Confidence Interval for categorical outcome
ellpri opened this issue · comments
Hi @kbattocchi, keith, I am building a CausalForest where i have Treatment Variable which is multi categorical [0,1,2,3,5] and the outcome is [0,1], where 1 being severe.
econml_causalForest = CausalForestDML(model_y=RandomForestRegressor(random_state=42),
model_t=RandomForestClassifier(min_samples_leaf=10, random_state=42),
discrete_treatment=True, cv=3, random_state=123
)
econml_causalForest.fit(Y=y_train, T=T_train, X=X_train, W=None)
print(f'econml_ATE_forest: {econml_causalForest.ate(X_test, T0=0, T1=5)}')
print(econml_causalForest.summary())
print(econml_causalForest.ate_inference(X))
Got the results as follows
Doubly Robust ATE on Training Data Results
==============================================================
point_estimate stderr zstat pvalue ci_lower ci_upper
--------------------------------------------------------------
ATE|T0_1 0.128 0.02 6.402 0.0 0.089 0.167
ATE|T0_2 0.143 0.019 7.596 0.0 0.106 0.18
ATE|T0_3 0.164 0.02 8.35 0.0 0.126 0.203
ATE|T0_5 0.313 0.02 15.827 0.0 0.274 0.352
econml_ATE_forest: 0.27076799164408494
Uncertainty of Mean Point Estimate
===============================================================
mean_point stderr_mean zstat pvalue ci_mean_lower ci_mean_upper
---------------------------------------------------------------
0.109 1.059 0.103 0.918 -1.968 2.185
Distribution of Point Estimate
=========================================
std_point pct_point_lower pct_point_upper
-----------------------------------------
0.946 -0.263 0.233
Total Variance of Point Estimate
==========================================
stderr_point ci_point_lower ci_point_upper
------------------------------------------
1.421 -0.374 0.377
------------------------------------------
Which results should i take into consideration Doubly Robust or DoublML. Both ATE estimates are different ? And how should i intrepret the ATE and CI?

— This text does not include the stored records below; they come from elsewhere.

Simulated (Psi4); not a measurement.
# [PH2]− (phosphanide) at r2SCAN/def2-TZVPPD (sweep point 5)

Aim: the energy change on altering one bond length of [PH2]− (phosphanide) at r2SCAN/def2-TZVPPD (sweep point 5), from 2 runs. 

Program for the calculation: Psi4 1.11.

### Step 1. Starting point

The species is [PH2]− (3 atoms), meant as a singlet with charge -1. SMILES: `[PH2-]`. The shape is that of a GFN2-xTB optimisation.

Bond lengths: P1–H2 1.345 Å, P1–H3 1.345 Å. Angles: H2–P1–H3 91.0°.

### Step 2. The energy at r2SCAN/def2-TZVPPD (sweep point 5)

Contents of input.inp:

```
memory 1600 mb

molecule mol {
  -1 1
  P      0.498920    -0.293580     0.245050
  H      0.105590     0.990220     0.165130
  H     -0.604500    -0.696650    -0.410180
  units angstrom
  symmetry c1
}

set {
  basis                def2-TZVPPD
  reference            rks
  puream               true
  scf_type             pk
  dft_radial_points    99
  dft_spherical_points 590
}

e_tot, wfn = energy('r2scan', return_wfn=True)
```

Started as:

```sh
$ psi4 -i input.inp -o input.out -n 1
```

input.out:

If you just care about the ATE on the training set, then use the doubly robust ATE (which you can get programmatically from the ate_
attribute). The ate()
method is more flexible, allowing you to also compute the ATE for other populations X, but it is not doubly-robust.
In terms of interpretation, a value of 0.313 means that increasing the probability of assigning an individual to treatment 5 instead of treatment 0 by p will increase the likelihood of a severe outcome by 0.313p. (This estimate is linear in the treatment probability which may not be completely realistic for a discrete outcome, since for some values of X we may have small variations in treatment that correspond to large variations in output, which would extrapolate to more than a 100% change in severity probability given a 100% change in treatment from one level to another, which is impossible)
@kbattocchi Hi Keith, Thanks for the reply. I am working with accident data. The treatment variable taken here is the relative velocity and '5' indicates more than 80kmph and '0' is 20kmph. The target variable is injury severity. I expected a result that would say if relative velocity changes from 0 to 5, it would increases the injury severity probability by x. But the way you intrepreted is little different.
- So the use case is not applicable here? In general, i want to analyse the parameters from the accident Database and its influence on injury severity which is a categorical variable.
- As you mentioned , ATE here is linear, so should i use Treatment Featurizer?
@ellpri I think that my answer is consistent with what you're looking for - changing 100% from '0' to '5' means changing the severity probability by 100% of 0.313, i.e. increasing it by 0.313. I only added the caveat because the linearity of the model is not necessarily completely realistic for discrete outcomes - we perform the estimate conditional on X by regressing the unexpected variation in outcome conditional on X and W to on the unexpected variation in treatment conditional on X and W, and empirically it's possible that for some X there was a big unexpected change in Y (there was a severe injury when we thought that was only 10% likely given X, say) but only a small unexpected change in T (the relative velocity was 5, and we thought that was 95% likely given X) - in that case it looks like a very small change in T leads to a big change in Y, which will extrapolate to a more than 100% change in outcome given a change in treatment from '0' to '5'. Despite this, empirically DML seems to generally perform well with discrete outcomes even though theoretically something like a "double machine learning for logistic regression" setup might be more appropriate.
The treatment featurizer won't affect this - you're already fitting a CATE model that is flexible in X (because you are using CausalForestDML), so featurizing X won't buy you anything - the linearity that I'm talking about is linearity in the treatment (probability). But discrete models are linear in the treatment without loss of generality.